ENH: Add way to write DATE types to Hyper
I'm trying to write a dataframe that contains datetime.date object to hyper using pantab.frame_to_hyper method and it raisers TypeError.
Steps to reproduce the problem:
import pandas as pd import datetime date = datetime.date(2020,5,8) df = pd.DataFrame({'Date': [date,date,date], 'Col' : list('ABC') }) df.head() df.info() import pantab from tableauhyperapi import TableName table = TableName('Extract','Extract') pantab.frame_to_hyper(df, 'random_db.hyper', table=table)
=> TypeError: Invalid value "datetime.date(2020, 5, 8)" found (row 0 column 0)
converting datetime.date to pd.datetime solves the problem df.iloc[0,0] df['Date'] = pd.to_datetime(df['Date']) pantab.frame_to_hyper(df, 'random_db.hyper', table=table)
other info: OS: macOS Catalina 10.15.3 pandas version 1.0.0 pantab version 1.1.0
Thanks
Hadi
Thanks for the report. This is “by design” in today’s world because there isnt a first class dtype in pandas for dates.
Your workaround is the suggested approach, though if you really want date and not date time in the extract it falls short. I think could use a keyword argument that allows you to explicitly store date time dtypes as dates - interested in trying a PR for that?

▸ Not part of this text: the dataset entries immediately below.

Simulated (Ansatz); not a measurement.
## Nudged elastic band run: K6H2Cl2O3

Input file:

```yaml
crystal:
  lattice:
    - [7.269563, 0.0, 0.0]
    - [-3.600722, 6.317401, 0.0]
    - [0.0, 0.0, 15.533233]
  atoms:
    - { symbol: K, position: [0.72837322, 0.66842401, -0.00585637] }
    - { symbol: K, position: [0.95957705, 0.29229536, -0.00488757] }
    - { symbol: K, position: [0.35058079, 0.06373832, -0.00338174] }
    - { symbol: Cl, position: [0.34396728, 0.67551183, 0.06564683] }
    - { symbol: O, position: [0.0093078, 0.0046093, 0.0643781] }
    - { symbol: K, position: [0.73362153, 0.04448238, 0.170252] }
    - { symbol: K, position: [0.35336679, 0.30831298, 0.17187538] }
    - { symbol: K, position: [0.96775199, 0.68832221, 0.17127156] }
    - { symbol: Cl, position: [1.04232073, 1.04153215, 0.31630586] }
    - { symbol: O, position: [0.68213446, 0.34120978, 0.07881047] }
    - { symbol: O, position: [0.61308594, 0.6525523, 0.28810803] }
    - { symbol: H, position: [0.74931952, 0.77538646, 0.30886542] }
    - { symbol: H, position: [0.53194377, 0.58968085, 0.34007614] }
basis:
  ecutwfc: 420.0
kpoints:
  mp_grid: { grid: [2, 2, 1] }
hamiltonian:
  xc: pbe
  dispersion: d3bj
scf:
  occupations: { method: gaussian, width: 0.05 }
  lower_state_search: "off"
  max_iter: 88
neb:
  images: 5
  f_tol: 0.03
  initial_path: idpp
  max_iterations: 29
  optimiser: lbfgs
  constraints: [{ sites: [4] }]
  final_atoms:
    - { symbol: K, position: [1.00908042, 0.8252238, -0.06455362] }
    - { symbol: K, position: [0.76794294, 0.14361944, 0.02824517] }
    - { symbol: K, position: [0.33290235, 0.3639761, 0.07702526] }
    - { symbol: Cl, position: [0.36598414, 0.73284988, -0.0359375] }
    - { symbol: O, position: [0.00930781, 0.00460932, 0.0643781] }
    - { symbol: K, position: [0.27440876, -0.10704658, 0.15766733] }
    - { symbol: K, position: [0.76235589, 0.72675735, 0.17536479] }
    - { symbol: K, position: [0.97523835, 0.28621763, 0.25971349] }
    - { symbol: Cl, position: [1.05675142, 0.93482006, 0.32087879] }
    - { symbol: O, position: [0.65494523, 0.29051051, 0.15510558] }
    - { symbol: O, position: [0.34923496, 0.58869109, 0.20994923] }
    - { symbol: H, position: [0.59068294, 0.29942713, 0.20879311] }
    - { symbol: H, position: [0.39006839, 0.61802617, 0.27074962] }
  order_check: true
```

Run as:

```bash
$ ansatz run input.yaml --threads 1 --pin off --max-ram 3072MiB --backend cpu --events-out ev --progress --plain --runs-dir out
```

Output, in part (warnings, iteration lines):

Thanks will, i'll make a PR.
I'm trying to make a PR for kwargs for casting datetime.date to pd.datetime. Can you grant me permission? Thanks
def frame_to_hyper( df: pd.DataFrame, database: Union[str, pathlib.Path], *, table: pantab_types.TableType, table_mode: str = "w", **kwargs: Union[str, list] ) -> None: """See api.rst for documentation""" if 'date_column' in kwargs: date_column = kwargs.get('date_column') if isinstance(date_column, list): for col in date_column: df[col] = pd.to_datetime(df[col]) elif isinstance(date_column, str): df[date_column] = pd.to_datetime(df[date_column])
You shouldn’t need any extra access. Make sure you fork the repo then push the branch to your fork, then make a pull request from there.
The instructions in the contributing guide should help so make sure to give that a look. Ping if you get stuck again.
Thanks!
Get Outlook for iOShttps://aka.ms/o0ukef
From: Hadi [email protected] Sent: Saturday, May 9, 2020 10:57:39 PM To: innobi/pantab [email protected] Cc: will_ayd [email protected]; Comment [email protected] Subject: Re: [innobi/pantab] ENH: Add way to write DATE types to Hyper (#100)
I'm trying to make a PR for kwargs for casting datetime.date to pd.datetime. Can you grant me permission? Thanks
def frame_to_hyper( df: pd.DataFrame, database: Union[str, pathlib.Path], *, table: pantab_types.TableType, table_mode: str = "w", **kwargs: Union[str, list] ) -> None: """See api.rst for documentation""" if 'date_column' in kwargs: date_column = kwargs.get('date_column') if isinstance(date_column, list): for col in date_column: df[col] = pd.to_datetime(df[col]) elif isinstance(date_column, str): df[date_column] = pd.to_datetime(df[date_column])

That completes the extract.